Wednesday, January 14, 2009

Fruit Roll-up

The stoner-action picture – now there is a bumpspark. Take that oldest motion picture genre, the one that started with the very first director’s cry of “do something!” and combine it with one of our most modern forms, the pratfall on a buzz. The question that comes with any such hybrid is does it move? What are the miles per gallon? Unfortunately for the Seth Rogen-Judd Apatow team, their Pineapple Express is no Prius.

As a screenwriter, I’ve toyed with this idea before. I don’t think you can go through college without noticing the potential in the potential fireworks between dreamy potheads and their worldly dealers. Hell, Hanna-Barbara married hippies and adventure with a dog named Scooby-Doo over thirty years ago. So why doesn’t Pineapple Express work? Why isn’t it Superbad? Because screenwriter Seth Rogen can’t decide whether he’s making an action picture that’s funny or making fun of action pictures.

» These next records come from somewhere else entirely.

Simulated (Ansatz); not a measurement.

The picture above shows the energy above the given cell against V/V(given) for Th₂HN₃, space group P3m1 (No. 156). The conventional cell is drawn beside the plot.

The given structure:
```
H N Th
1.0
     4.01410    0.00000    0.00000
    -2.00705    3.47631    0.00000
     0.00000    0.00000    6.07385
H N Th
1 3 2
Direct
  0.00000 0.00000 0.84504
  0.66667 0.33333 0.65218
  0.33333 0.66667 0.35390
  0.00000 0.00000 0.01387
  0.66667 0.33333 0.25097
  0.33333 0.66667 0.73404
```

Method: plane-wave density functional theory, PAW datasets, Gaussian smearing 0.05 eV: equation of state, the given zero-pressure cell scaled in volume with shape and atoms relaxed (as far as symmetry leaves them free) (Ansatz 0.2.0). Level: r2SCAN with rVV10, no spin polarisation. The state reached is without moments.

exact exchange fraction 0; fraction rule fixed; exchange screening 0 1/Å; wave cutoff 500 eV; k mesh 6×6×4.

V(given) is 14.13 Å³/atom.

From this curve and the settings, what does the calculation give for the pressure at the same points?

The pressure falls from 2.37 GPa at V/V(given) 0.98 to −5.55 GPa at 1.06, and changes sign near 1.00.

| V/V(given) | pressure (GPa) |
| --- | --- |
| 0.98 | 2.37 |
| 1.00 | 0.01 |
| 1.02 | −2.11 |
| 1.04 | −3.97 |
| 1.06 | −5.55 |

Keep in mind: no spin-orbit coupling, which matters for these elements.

Rogen is funny here, of course. Like John Candy, his physicality, his mere presence, always brings a laugh. That James Franco steals the show with a career boosting performance is a bit of smoke however – Jeff Spicoli wasn’t much of a stretch when Sean Penn created him. Franco is a promising actor and the idea that this is showing his range is an insult to him.

I was afraid this film was going to rely on its audience already laughing when it walked up to the ticket counter. I can’t really accuse the filmmakers of that, of resting on their bongs; this is just a difficult balance to pull off. Whether Abbott and Costello were meeting Frankenstein, or C-3PO and R2-D2 were ducking blaster fire, the comic duo is always welcome in the middle of all that seriousness; their comedy compliments the danger. In Pineapple Express, the balance is off because the filmmakers are clearly outside their comfort level in the new genre. It is too bad that they fail, but why the fail says a lot about the genre where they excel.

The biggest, initial sign of a problem is that the bad guys are funny. Gary Cole and Rosie Perez as a drug dealer and a crooked cop are not threatening at all, when they should be. Their dialogue feels as improvised as the comedy scenes, which it should not. Thrillers, even funny thrillers, without a real threat, don’t thrill. The antagonists can be fools - there is no greater danger than fools - but they must be dangerous. Go all the way back to silent greats Buster Keaton, when that house came down around him, or Harold Lloyd, hanging from that tower clock. In those fundamental comic moments, the danger fuels, even heightens our laughter. We identify with the threat and it pulls us in. A one liner in a tight situation is there to let off steam. Unfortunately, Rogen never takes the action part of his screenplay seriously and the comedy he’s trying to create suffers.

Alfred Hitchcock called a MacGuffin the plot device that motivates the characters in an action movie that has little meaning for the audience. Here we clearly see that while the audience isn’t really concerned about the plot devices, they do want the characters in the film to be concerned with and motivated by them. Comedy ultimately relies on the suspension of disbelief, the ability to believe in the world of the creation, as much as fantasy does. Remember Harvey Korman, who died this year, who used to constantly lose his composure on The Carol Burnett Show? Admittedly, he was fun to watch. Jimmy Fallon, however, made cracking a smile into his whole shtick on SNL, which didn’t translate very well in his films. Korman was able to pull that stunt for as long as he did only because he was working with Tim Conway, one of the kings of all straight men, who always believed in his situation, who always had a straight face no matter how crazy the moment.

You cannot find the comedy in a situation while making fun of the situation as well. It is the difference between the Zucker brother’s original Airplane and Scary Movie XXIV.

The Seth Rogen-Judd Apatow team’s biggest successes are the films where they subtly unite the comedic situations of their characters with their emotions. The adventure that is adolescence is the balance for the comedy in Superbad. One of the biggest gross-out comedies of all time, the Farrelly’s brother’s There’s Something About Mary, transcended all their other work, again because the characters were sympathetic verses over-the-top. It was a perfect balance of touching and tickling and Superbad is a direct descendent.

In Pineapple Express, the action goes from lackluster to completely ridiculous. In the climax of the film, the action sequences switch from satire to sadism in the blink of an eye. You can almost feel Rogen becoming frustrated with his script and his new genre. When you think of action-comedies that were successful, 48 Hours, Ghostbusters... the threat and the larger world of the movie were as real as the heroes were hysterical.

I appreciate failed movies much more than just bad ones, not just because the filmmakers were honestly attempting something. They are also like cadavers you can dissect to see where they went wrong. Too me Pineapple Express is a failed movie, but a wonderful bumpspark, that shows us how comedy works and what comedy requires far better than any success.